Introduction to Distributed Systems
A distributed system is a collection of independent computers that appear to their users as a single coherent system. The computers communicate over a network, coordinate their actions, and share resources.
Why Build Distributed Systems?
Scalability: a single machine has limits on CPU, memory, storage, and network bandwidth. Distribute the load across many machines.
Availability: if one machine fails, others continue to serve requests. Replicate data and services.
Geographic distribution: place servers close to users to reduce latency.
Cost efficiency: commodity hardware is cheaper than high-end mainframes; horizontal scaling is often more cost-effective than vertical scaling.
Specialization: different components can use hardware optimized for their workload (storage-optimized, compute-optimized, memory-optimized).
Challenges
Partial failure: some components fail while others continue. Unlike a single machine (crash = nothing works), a distributed system must cope with some nodes being unavailable while the rest keep running.

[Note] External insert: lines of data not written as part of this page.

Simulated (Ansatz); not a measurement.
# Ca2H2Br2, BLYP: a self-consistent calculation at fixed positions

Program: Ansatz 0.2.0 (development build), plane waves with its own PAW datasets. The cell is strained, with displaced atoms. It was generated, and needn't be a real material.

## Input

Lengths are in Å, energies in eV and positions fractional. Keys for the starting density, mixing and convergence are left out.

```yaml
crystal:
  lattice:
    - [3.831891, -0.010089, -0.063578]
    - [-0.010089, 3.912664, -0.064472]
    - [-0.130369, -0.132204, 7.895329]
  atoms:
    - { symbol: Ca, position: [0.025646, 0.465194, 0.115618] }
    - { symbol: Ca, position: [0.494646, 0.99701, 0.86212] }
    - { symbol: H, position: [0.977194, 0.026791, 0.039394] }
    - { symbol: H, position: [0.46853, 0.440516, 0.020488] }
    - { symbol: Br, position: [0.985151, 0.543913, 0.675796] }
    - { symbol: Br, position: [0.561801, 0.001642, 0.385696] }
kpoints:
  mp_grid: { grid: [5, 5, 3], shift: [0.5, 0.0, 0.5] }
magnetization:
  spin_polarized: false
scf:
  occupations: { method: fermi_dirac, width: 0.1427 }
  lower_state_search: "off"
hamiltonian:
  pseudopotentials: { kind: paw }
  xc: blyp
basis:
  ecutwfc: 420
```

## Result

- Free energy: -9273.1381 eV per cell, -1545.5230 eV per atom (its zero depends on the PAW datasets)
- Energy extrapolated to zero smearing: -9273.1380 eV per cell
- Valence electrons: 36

Network unreliability: messages can be lost, delayed, reordered, or duplicated. A sender cannot distinguish between “the receiver crashed” and “the message was lost.”
Concurrency: many processes run simultaneously and may conflict.
Heterogeneity: nodes may run different hardware, OS, and software.
No global clock: there is no single source of truth for time. Clocks drift. Causality must be inferred.
Consistency: keeping data consistent across replicas when they can be updated independently.
Fallacies of Distributed Computing
Eight common false assumptions developers make:
- The network is reliable.
- Latency is zero.
- Bandwidth is infinite.
- The network is secure.
- Topology doesn’t change.
- There is one administrator.
- Transport cost is zero.
- The network is homogeneous.
These fallacies lead to systems that work in development but fail in production.
Properties of Distributed Systems
Transparency: hide distribution from users and applications. Access, location, migration, replication, failure, and concurrency transparency.
Openness: use standard interfaces and protocols so components can be replaced or extended.
Scalability: scale in size (more users, more data), geography (wider area), and administration (more organizations).
Dependability: availability (system is up and usable), reliability (correct operation over time), safety (no catastrophic failures), maintainability (ease of repair).
System Models
Communication models:
- Synchronous: bounded message delays and processing times. Easier to reason about; unrealistic for WANs.
- Asynchronous: no bounds on delays. More realistic; harder to build fault-tolerant protocols.
- Partially synchronous: asynchronous most of the time, synchronous eventually. Used to prove practical protocols (Paxos, Raft).
Failure models:
- Crash-stop: a node stops working and never restarts. Others can detect it.
- Crash-recovery: a node may stop and restart, losing state not written to stable storage.
- Byzantine: a node may exhibit arbitrary behavior (send incorrect messages, lie). The hardest to handle.
Network models:
- Reliable: no message loss.
- Fair-lossy: messages may be lost, but will eventually get through if retried.
- Arbitrary loss (Byzantine network): an adversary can drop, modify, or inject messages.
Metrics
Latency: time to complete one request. Measured as median (p50), p95, p99, p999.
Throughput: requests per second the system can sustain.
Availability: fraction of time the system is operational. Typically expressed as “nines”: 99.9% = 8.76 hours downtime/year; 99.99% = 52.6 minutes; 99.999% = 5.26 minutes.
Durability: probability of data not being lost. Measured as “nines” of annual failure probability.
Consistency: how up-to-date reads are relative to writes.
Horizontal vs. Vertical Scaling
Vertical scaling (scale up): add more CPU, RAM, storage to a single machine. Simple; no distribution challenges; limited by hardware ceilings and cost.
Horizontal scaling (scale out): add more machines. Requires partitioning data and load; introduces distributed system challenges. Essentially unlimited scale.
Most modern large-scale systems use horizontal scaling with a data partitioning (sharding) strategy.
Examples of Distributed Systems
| System | Purpose |
|---|---|
| Google Search | Distributed web crawl, indexing, ranking |
| Amazon DynamoDB | Distributed key-value store |
| Apache Kafka | Distributed event streaming |
| Kubernetes | Distributed container orchestration |
| Cassandra | Distributed wide-column store |
| Apache Spark | Distributed data processing |
| Bitcoin | Distributed ledger (Byzantine fault tolerant) |